The International Monetary Fund (IMF) has outlined a set of reforms the country must implement in order to qualify for a new IMF-supported program.
The guidelines were issued after a team from the lender spent two weeks in the country, scrutinising the country's economic outlook, in preparation for the new program.
For Kenya to qualify for the new support program, the government will be required to restore fiscal credibility, ensure debt sustainability, and strengthen transparency and governance within the public sector, the IMF clarified.
According to the IMF staff team lead Haimanot Teferra, prioritising these reforms will be vital in minimising fiscal, financial, and external risks that have long threatened the country’s economic stability.
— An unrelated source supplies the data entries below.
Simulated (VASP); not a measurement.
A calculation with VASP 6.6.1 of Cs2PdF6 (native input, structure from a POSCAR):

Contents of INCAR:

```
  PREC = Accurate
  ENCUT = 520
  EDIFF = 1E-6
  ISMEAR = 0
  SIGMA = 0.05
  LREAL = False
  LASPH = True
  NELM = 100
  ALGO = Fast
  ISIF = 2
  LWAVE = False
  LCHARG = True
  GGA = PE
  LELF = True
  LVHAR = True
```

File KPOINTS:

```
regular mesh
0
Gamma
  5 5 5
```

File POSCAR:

“The IMF staff team made progress in taking stock of the latest macroeconomic and financial sector developments, assessing the economic outlook, and holding initial discussions with the Kenyan authorities and other stakeholders on a reform agenda that could pave the way for an IMF-supported program," she stated.
During their visit, the team held meetings with President William Ruto, Treasury Cabinet Secretary John Mbadi, and Central Bank of Kenya Governor Kamau Thugge, among other stakeholders.
"The IMF team also engaged with members of Parliament, officials from various government agencies, and representatives from civil society organizations, private businesses, the financial sector, and development partners," Teferra stated.
“We welcome the Kenyan authorities’ candid engagement and remain steadfast in our commitment to partnering with Kenya to secure a more robust, sustainable, and inclusive economic future for all Kenyans," she added.
The new programme is set to be the successor of the US$3.6 billion (Ksh465.2 billion) one that was terminated prematurely in March.
If approved, the new agreement will play a key role in stimulating economic growth and lowering the cost of living in the country.
Earlier this year, in June, another team from the lender was dispatched to conduct a two-week survey of the country's anti-graft legal and institutional framework, in addition to examining graft risks in fiscal and central bank governance, the rule of law, and market regulations.
According to the IMF, the assessment was key in ensuring that the government reinforces its anti-graft capacity before it enters into a new funding agreement with the lender.
The announcement comes just days after the World Bank urged the government to consider raising some consumption taxes, including excise duty and value-added tax (VAT).
In its latest advisory, the global lender linked the proposal to Kenya's rising pending bills, which increased from Ksh421.6 billion in March to Ksh526 billion by June this year.